There are limits to how much you can soak the rich, of course, because the rich have lots of resources to put into tax-planning and lots of choices about how and when they receive their income. Progressives sometimes talk about the tax code as though it had to be fitted to the complex ways in which corporations and high-income individuals conduct their business without quite seeming to understand that those practices did not appear ex nihilo but developed in response to existing tax incentives. Creating new tax incentives will create new economic behavior.

Presented with that economic reality, the demagogue will reliably turn to cheap moralism, insisting that this is a matter of “fairness,” with the rich failing to “pay their fair share.” We already lean very heavily toward the top for tax revenue, with the top 1 percent paying 40 percent of all federal income taxes while earning only 20 percent of the income, and the top 20 percent of earners paying almost 90 percent of all federal income tax. With the top 1 percent paying a tax burden that is twice its share of income, it would seem to me that they are paying more than their fair share already. But that is the attraction of vague adjectives such as “fair” — it can mean whatever a politician needs it to mean.

But we should keep the basic math in mind there: Concentrating on the top 1 percent for new tax revenue takes 80 percent of all income off the table. It is going to be difficult to raise a lot of new tax revenue when you are fencing off almost all of the potentially taxable income.

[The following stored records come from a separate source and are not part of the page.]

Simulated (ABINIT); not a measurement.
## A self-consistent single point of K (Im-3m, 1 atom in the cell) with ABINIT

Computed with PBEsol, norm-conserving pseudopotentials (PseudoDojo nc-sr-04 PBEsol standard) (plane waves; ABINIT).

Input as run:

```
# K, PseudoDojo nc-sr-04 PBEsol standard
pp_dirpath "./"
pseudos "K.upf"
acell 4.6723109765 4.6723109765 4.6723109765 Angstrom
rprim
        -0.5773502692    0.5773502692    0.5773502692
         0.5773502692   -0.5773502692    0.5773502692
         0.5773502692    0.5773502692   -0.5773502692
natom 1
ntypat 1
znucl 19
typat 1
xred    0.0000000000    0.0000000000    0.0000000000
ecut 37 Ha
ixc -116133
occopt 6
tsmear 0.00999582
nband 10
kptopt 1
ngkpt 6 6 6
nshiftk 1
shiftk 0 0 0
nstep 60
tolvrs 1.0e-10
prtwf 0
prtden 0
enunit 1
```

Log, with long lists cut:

That is one reason we should remind our progressive friends — very often — that the difference between the U.S. tax system and the tax regimes of the Scandinavian countries they profess to admire is not how the wealthy are taxed but how the middle classes are taxed: In the United States, a married couple has to earn almost ten times the median income before the top marginal rate kicks in, while in Sweden the top rate applies to those earning only 1.5 times the median income. Put another way, about 1 percent of U.S. households pay the top marginal rate, while one out of three would pay that rate should we follow the Swedish example. And the Swedish top rate is 57 percent to our 37 percent. If you want Scandinavian benefits for the middle classes, you’re probably going to have to impose Scandinavian taxes on the middle classes, too. I don’t think that would be a very good idea, but it would at least be honest — unlike pretending that the middle classes can have their Sweden on the cheap,

Income-tax comparisons get convoluted because the United States has more than one federal income tax — in addition to the one we call the income tax, there is FICA, a bundle of payroll taxes we pay on top of the other income tax, not to mention state and local income taxes. Some of that payroll tax is, in theory, paid by employers rather than by employees, but most economists think that in most cases, employees end up bearing most of the burden through lower wages. Because of the way taxes get spread around through the economy, in a real sense, nobody really knows what the cost of taxes is to his own household, even if he knows to the penny what his 1040 says.

Likewise, while it is the case that billionaires tend to have a lot more investment income than salary income, lots of ordinary middle-income people have investment income, too, in their pensions and retirement funds. As shareholders, they are payers of the corporate income tax and payers of investment taxes, and they benefit from the preferential tax treatment of investment income just like the Wall Street and Silicon Valley guys do. There isn’t any reason we have to tax capital gains in a preferential way; then again, there isn’t any reason we have to tax capital-gains income at all — businesses already pay corporate income tax, and dividends and other profit distributions are paid out of money that already has been subjected to that tax. Some thriving and happy European countries, Switzerland and Belgium among them, do not normally tax capital gains at all. They still manage to fund large, active central governments.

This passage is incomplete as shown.